As the American strikes on the Taliban’s military infrastructure continue, the political effort to replace
the Taliban with a government more favorable to the Afghans and their neighbors enters a delicate phase. Many Afghans want a quick end to the bombing, and look hopefully to the collapse of the Taliban. They look to the former Afghan King Zaher Shah, now living in exile in Italy, to lead their country out of this political morass.
From his home-in-exile in Rome, King Zaher Shah and his advisers welcome a steady stream of visitors delegates from all segments of Afghan society, including former mujahideen leaders, heads of various tribes and educated Afghans from the United States and Europe.
As a U.S. citizen, born and raised in Afghanistan, I had a recent opportunity while in Rome to meet and talk with key people in the king’s retinue. In our talks, they outlined the king’s plans for a post-Taliban Afghanistan. And while I, like most Afghans, look forward to the king’s return to Afghanistan, and support his plan for the future of the country, I found myself disagreeing with their views on how the new government of Afghanistan should be formed.
The phrase “broad-based government” was frequently used to characterize the king’s current thinking about the future government of Afghanistan. In the aftermath of the Taliban collapse, the king envisions a convening of an emergency Loya Jerga, a council of elders and tribal leaders inside Afghanistan. This Jerga would appoint the head of state, which would, in turn, form a government under the United Nations auspice.
It is my belief as well as the belief of many others familiar with the history of Afghanistan that the formation of a “broad-based government” will only serve to re-ignite the conflict.
For many Afghans, memories are still fresh of the anarchy that followed the withdrawal of Russian troops in the early ‘90s. Some argue erroneously that the anarchy was the result of the political vacuum left at the end of the war.
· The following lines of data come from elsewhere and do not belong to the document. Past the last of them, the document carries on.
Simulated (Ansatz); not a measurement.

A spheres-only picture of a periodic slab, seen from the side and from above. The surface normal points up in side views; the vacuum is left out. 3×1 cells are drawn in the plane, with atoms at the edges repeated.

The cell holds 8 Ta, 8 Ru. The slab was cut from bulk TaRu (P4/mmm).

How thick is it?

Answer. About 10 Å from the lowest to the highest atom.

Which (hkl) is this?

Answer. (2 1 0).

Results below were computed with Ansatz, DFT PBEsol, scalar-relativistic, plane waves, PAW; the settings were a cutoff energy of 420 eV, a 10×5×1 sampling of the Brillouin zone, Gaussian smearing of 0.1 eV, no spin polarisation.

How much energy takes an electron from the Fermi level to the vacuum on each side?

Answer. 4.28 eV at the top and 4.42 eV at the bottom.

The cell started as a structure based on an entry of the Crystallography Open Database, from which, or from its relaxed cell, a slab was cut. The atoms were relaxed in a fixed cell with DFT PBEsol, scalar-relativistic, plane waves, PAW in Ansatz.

Shortly after the collapse of the Russian-backed communist government in 1991, a coalition of the mujahideen groups took over. Burhanudeen Rabani, the North Alliance leader, then the head of the Jamiat-i-Islami Party, became president. His government was broad-based. The result was chaos. During his four years in office, his power never extended beyond the capital city of Kabul. Leaders of different groups and warlords fought amongst themselves to gain control of Kabul. They fired rockets indiscriminately on Kabul citizens, killing thousands. Looting and raping became rampant. And citizens were subject to checkpoints to collect illegal tax and extort ransom.
Today, Mr. Rabani, with the backing of Russia’s President Putin, claims he is the president of Afghanistan and demands that he be part of the new broad-based government. But including Mr. Rabani or his appointee in the future government will certainly be a recipe for disaster.
First, the groups that wish to be included in the government are not the true representatives of the people they claim to represent. They are only loosely connected via personal, regional, religious, or ethnic ties. Second, it will open a window of opportunity for several notorious groups like, Hizb-I-Islami and Hizb-I-Wahdat who are accused of committing atrocities to follow suit. Third, most of the former mujahideen groups including Mr. Rabani’s party are fundamentalists and have their own vision of Islamic government to impose on the citizens. Fourth, the broad-based government would also include some element of “moderate” Taliban. The Taliban, however, are not moderate, and any compromise will prove disastrous.
Post-Taliban Afghanistan needs educated technocrats to build their country, not a tribal leader as education minister or an ex-mujahideen leader as reconstruction minister.
To some Afghans I spoke with, a broad-based government is the equivalent of political amnesty for those groups, who in the past have committed atrocities. They are abhorred by the majority of Afghans. The Taliban came to power on the premise of purging the county from those so-called ex-mujahideen leaders who now want to be part of the new government. It is the Afghan neighbors like Pakistan, Iran, and Russia, who insist on the broad-based government for their own interest. During the past two decades of civil war, neighboring countries have harbored some Afghan groups to ensure their own political agenda. It is equally important that the American officials and the U.N. special envoy to Afghanistan drop their support of a broad-based government and instead advocate a transition government. This government would be comprised of skilled Afghans who are able to draw up a new constitution and rebuild their homeland.
The alternative to a broad-based government is clear: a transitional government of technocrats who have the expertise to build this nation from the ground up. When law and order are restored under U.N. peacekeeping forces, a constitution can be drawn up similar to that of 1964 signed by King Zaher. This constitution will include and protect all regardless of ethnic, regional, and religious background.
Wahab Raof Ghafary, a graduate of an Afghan law school, lives in San Diego.